Richard H. Dolan, New York City (Schlam, Stone, Caro & Dolan, New York City, on brief), for plaintiffs-appellants.

Doron Gopstein, New York City (Frederick A.O. Schwarz, Jr., New York City Corp. Counsel, Leonard Koerner, George Gutwirth, New York City, on brief), for defendants-appellees.

Before FEINBERG, Chief Judge, and LUMBARD and NEWMAN, Circuit Judges.

NEWMAN, Circuit Judge:


This is an appeal from an order of the District Court for the Eastern District of New York (Mark A. Costantino, Judge) denying a preliminary injunction that had been sought to prevent officials of New York City from operating a shelter for homeless men. The appeal also challenges the District Court's dismissal, for lack of subject matter jurisdiction, of the complaint's first cause of action alleging a denial of rights protected by the Due Process Clause of the Fourteenth Amendment. For the reasons that follow, we affirm the denial of the injunction; we also affirm the dismissal of the first cause of action, but do so for failure to state a claim on which relief can be granted, rather than for lack of subject matter jurisdiction.
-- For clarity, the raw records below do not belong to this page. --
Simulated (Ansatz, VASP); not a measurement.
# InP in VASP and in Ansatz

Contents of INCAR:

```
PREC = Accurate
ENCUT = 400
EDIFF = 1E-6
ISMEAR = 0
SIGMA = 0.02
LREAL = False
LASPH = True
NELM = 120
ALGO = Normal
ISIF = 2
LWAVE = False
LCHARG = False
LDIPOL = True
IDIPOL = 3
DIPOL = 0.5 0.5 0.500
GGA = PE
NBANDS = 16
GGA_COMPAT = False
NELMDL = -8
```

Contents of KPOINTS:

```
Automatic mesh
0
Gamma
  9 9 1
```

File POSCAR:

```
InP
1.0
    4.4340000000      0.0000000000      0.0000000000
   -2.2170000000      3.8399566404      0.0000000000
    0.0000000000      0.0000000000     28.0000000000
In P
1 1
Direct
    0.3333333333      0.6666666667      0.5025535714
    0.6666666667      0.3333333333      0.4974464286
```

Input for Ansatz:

The suit was filed by the Brooklyn Academy of Music (BAM) Historic District Association and some of its members against the Mayor and Commissioner of Social Services of New York City. The District is a three-block area located in the Fort Greene Community of Brooklyn. The population of the census tract encompassing the Historic District is approximately 77 percent non-White. Residents of the Fort Greene Community and especially members of the BAM Historic District Association have worked hard to combat the deterioration of their neighborhood and to maintain and improve the quality of life there. Their immediate concern in this litigation is a thirteen-story building located at 55 Hanson Place, one of the boundaries of the Historic District. The building, which at one time housed the Brooklyn YMCA, is currently owned by New York State. Since 1977 the building had been vacant until the events precipitating this lawsuit. In January 1983 the City announced that among new sites that it would begin using as shelters for homeless men was 55 Hanson Place. The City obtained the right to use a portion of the premises under an oral agreement with the State. No rent is being paid. Initially the City housed up to sixty men in basement quarters of the building. The City intends to renovate the first floor of the building and use that floor, rather than the basement, as a shelter with a capacity for 150 men.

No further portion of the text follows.